Given the Brunello appellation’s recent storms, this February’s Benvenuto Brunello could have been an event as dismal as the weather. That it wasn’t can be credited to the quality of the 2006 vintage, this year’s new-release wine, and to the seriousness and tenacity of the producers, who confronted the blasts of bad publicity — taken much more seriously in Italy than they ever were here — and went steadily about their business of making world-class wine — bottled sunshine, as much for them as for consumers.

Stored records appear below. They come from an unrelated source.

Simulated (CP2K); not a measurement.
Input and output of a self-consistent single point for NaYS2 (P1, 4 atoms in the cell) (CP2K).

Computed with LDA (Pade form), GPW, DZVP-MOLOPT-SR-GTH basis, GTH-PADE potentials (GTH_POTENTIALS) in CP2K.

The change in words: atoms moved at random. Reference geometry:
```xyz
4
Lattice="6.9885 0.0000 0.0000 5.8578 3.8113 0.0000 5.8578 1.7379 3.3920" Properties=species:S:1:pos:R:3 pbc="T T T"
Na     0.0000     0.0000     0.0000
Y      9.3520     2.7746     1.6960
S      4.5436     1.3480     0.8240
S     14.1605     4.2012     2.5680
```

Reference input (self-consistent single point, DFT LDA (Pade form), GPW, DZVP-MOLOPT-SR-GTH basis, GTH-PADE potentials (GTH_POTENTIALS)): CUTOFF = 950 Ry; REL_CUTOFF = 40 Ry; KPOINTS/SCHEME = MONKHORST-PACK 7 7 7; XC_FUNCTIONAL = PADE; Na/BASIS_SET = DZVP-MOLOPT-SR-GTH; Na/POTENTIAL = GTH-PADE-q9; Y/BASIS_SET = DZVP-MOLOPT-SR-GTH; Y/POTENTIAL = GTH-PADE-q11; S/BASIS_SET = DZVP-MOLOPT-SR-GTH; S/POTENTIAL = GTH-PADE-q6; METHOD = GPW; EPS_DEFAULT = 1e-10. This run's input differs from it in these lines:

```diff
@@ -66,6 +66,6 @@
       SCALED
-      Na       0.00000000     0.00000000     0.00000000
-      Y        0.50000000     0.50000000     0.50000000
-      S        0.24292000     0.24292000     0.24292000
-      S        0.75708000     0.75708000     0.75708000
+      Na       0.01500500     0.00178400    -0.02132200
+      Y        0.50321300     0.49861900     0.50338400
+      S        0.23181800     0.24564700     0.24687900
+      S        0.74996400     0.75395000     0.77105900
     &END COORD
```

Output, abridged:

Despite their man-made problems, Brunello and its makers have ample reason for good cheer. Nature has so far been very kind to them in the new millennium. The 2006 joins a long list of fine vintages for this 100 percent Sangiovese appellation: 2001 was — and is — a brilliant, long-lived vintage, and while 2002 was too rainy and 2003 too hot for top-quality wines, 2004 snapped right back and almost matched ’01. The 2005 followed with charming, very accessible wines, and ’06 has now appeared with very structured, seemingly very long-lived wines, classic in their profiles. This is what Roberto Guerrini of the top-flight Fuligni estate says about ’06:
The vintage 2006 is really one of the best produced in Montalcino in recent times, and this has been rightly acknowledged by five stars [the Consorzio’s rating of the vintage]. The 2006 is the result of a great balance between rain and good sun, never too burning. June was rainy but July was beautiful; then came an alternation of a few rains in the right moments and sun again, especially during the harvest. The analytical data are all very high but absolutely balanced against each other. This creates the exceptional elegance and classicity of the 2006 in general as a vintage. To find a historical comparison for ’06 could be difficult. We should probably think of structured vintages that have been very elegant at the same time — maybe 1988.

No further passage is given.